Custom controls software and flight computer? Check.
3D-printed supersonic gas jet nozzles? Check.
So far it's been a fun ride and I've learned about a host of new topics. I've also managed to upgrade some of my practical engineering skills from 1990 to 2016. Now there's another new topic to learn: Solenoid valves to control the flow of gas to the nozzles. Well, new to me anyway - solenoid valves have been around since 1910.
Thinking about the HAPP, the design requirements for its valves look something like this:
- Must permit sufficient flow of gas at target pressure (100 PSI) to achieve nominal jet force. Valve flow is usually expressed in terms of a flow coefficient Cv. After doing the math, it looks like we need a Cv of 0.65 or higher for each of the 12 jets, or about 1.3 for a single valve powering 2 jets in tandem.
- Must permit high frequency actuation (on/off cycles) in the range of 10 per second or higher - remember the "machine gun" effect in the controls simulation?
- Actuation speed (time to open & time to close) must be as short as possible, in the range of 50 milliseconds or lower. This follows from the actuation frequency requirement.
- Lowest weight valve we can find that satisfies the first three requirements. Every extra gram is lost altitude when the HAPP flies.
- Packaging - how the valve is arranged and attached to the HAPP - is secondary. We can engineer around it. Of course, smaller is better.

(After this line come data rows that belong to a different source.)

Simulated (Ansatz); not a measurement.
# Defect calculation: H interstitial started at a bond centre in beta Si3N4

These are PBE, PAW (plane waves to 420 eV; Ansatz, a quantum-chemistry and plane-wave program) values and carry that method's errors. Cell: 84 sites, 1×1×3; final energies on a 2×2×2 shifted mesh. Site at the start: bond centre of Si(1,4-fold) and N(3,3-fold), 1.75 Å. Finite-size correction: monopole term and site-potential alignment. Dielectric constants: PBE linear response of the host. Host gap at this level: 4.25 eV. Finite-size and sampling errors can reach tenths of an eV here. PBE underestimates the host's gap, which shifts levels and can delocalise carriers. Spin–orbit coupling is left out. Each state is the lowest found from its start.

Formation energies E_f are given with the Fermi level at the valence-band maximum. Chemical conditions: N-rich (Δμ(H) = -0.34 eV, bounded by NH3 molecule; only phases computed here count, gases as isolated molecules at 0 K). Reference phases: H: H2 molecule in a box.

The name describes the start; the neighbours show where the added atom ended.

After many hours browsing through vendor catalogs on the web, I came across a rather unique valve from Festo. The Festo MHJ series valves are lightning-fast with a switch-on time of 1.0ms and a switch-off time of just 0.5ms. That's more than 10 times faster than most solenoids. The MHJ10-S-2,5-QS-6-HF (high flow) version has a Cv of 0.66. The valves are also featherweight at just 47 grams. Typical 2-way, direct-acting soleniod valves can weigh two or three times more. A single 5-way, 3-position valve can have the same functionality as two of the Festos but may weigh 5 times more. Even more compelling, the Festos contain a built-in relay, so we could potentially eliminate the relay board shown in a previous post.
There's just one issue with these valves: Maximum operating pressure is listed as 87 PSI. We need at least 100. However, all the other specs seemed to blow away any other valves I could find, so I thought I'd take a chance that the datasheet is conservative and the valves might actually be able to take 100+. I ordered two for testing.
Since we eventually need to connect multiple solenoids with some sort of compressed gas supply, we also need a manifold. I found this little aluminum guy with one inlet port, six outlet ports, and an additional port we can use for a pressure transducer (the flight controller must know actual pressure to the jets in real time so it can estimate instantaneous jet force).
The last major component of the pneumatic system for static fire tests is some sort of compressed gas source. For the flight hardware we'll likely use a lightweight carbon-fiber tank and regulator, like this and this. For the static fire tests it will be inconvenient to repeatedly charge a small tank and we're better off using a common air compressor like the one I had in my garage. It will output 155 PSI, which should be more than enough.
Rounding out the pneumatic system for the static fire tests, I procured some standard 3/8"OD pneumatic tubing and a variety of quick connects.
Now it's time to set up the static fire stand, wire up the instrumentation, and make some noise!